An unintentional (or intentional) employee blunder can erupt out of nowhere, bringing havoc with it. These situations are the cause of most common brand management crisis events, but they are also the easiest to prepare for and avoid. How you handle this fallout and the speed with which you act, can save or destroy you.
So, let’s look at the five top ways to plan for and manage a brand reputation crisis situation.
1. Be prepared
It is always better to be prepared with a plan that gives you choices. Following a ready-made brand reputation plan will give you the confidence to solve the problem successfully and prevent you from making rash decisions.
Organise a team that will run your plan
Benjamin Franklin said, “By failing to prepare, you are preparing to fail.” Wise words indeed.
To avoid this, organise a brand management team – employees from HR, Marketing, PR and Legal will be best equipped for this role as they have a diverse range of skills across people and reputation management. Ask this team to create a plan, focusing on what could cause issues for your business and how to solve them. Determine ways you can bring problems to a swift conclusion while also knowing what tone and language you will want to use. Decide on response times and stick to them, and designate duties to your brand management team to ensure everyone is clear of their role.
Search the internet for brand management crises and ways in which they were put to bed successfully; reading up on those that ended in disaster can make for sobering but enlightening reading too.
Make sure the plan clearly outlines the difference between a brand crisis and an unfavourable PR moment as, on the brand crisis scale, a negative brand review is a million miles away from an unsolicited fraud claim. Have a strategy for the minor and major possibilities. Knowing whether to speak directly to a few unhappy customers or dive in and go public can save you from escalating an issue into a crisis. Try not to waver from the plan unless it is absolutely necessary.
Implement a social media policy
Set out a clear social media policy for employees. The guidelines must be precise and give expectations for acceptable use of branded accounts. Ensure that employees are also given explicit guidelines on how you expect them to talk about the business on their own personal social media accounts.
Maximising the personal reputations of your executives online is also an essential. If you nurture their professional social media presence on sites like LinkedIn and Twitter you are ultimately protecting your brand and allowing its biggest advocates to always say the right thing.
Manage access to your social media accounts with caution. Restricting social media access to branded accounts, so only a few chosen employees have the necessary passwords, could avoid unnecessary disaster. This should be a part of your social media policy and is something 60% of businesses now do.

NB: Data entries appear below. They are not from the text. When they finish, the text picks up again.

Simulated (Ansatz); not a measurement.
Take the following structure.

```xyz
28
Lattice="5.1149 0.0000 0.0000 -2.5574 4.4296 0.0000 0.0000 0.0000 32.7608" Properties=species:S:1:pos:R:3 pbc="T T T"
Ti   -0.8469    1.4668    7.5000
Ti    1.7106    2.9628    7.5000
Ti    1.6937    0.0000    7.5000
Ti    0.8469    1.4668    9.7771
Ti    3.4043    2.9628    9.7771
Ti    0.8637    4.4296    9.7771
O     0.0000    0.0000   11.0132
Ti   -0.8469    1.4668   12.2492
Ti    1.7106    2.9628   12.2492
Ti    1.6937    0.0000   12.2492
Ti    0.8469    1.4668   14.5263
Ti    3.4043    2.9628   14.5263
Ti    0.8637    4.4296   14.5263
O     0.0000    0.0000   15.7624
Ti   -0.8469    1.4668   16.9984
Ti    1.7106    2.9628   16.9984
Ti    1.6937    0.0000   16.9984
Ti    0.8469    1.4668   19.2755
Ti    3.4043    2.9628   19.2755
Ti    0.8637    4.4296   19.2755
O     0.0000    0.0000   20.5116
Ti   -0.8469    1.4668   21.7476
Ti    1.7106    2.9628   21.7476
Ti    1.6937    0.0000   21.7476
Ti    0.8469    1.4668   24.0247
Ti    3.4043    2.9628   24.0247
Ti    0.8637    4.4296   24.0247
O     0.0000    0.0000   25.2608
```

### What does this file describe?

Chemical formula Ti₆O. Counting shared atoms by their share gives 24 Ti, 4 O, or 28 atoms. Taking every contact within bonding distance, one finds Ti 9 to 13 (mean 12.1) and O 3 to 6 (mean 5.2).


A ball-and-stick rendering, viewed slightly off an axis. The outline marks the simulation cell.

Don’t wait for a brand crisis to hit you between the eyes – be on top of your brand’s reputation by listening to what other people are already saying about you. Monitor and evaluate your customer feedback and listen to social chatter, which could give you the edge when it comes to predicting a crisis. It’s important for customers to see positive customer reviews and social media posts dating back over a long period of time, as potential buyers will feel more confident you have a trusted and steady reputation.
Invest in social listening and customer feedback tools. Feefo offers customer feedback that software can help you constantly monitor and evaluate conversations about your brand. Our software helps you to listen to what is being said in good times, as well as bad.
2. Assess the situation
If your brand reputation suffers a large blow, the first thing you will want to do is assess the damage. Decide how serious the situation is. The way you conduct your entire media and customer response will revolve around this evaluation.
Understand what the problem is and how the media is presenting it. Listen to the journalistic communities – what is it they are most offended by? Knowing and understanding where they feel let down or abandoned will enable you to work out how to put things right. Using your social listening tools they will inform you of what your audience is saying, the keywords that are being used in customer feedback and the sentiment they are feeling. This will guide you in determining your reaction and response.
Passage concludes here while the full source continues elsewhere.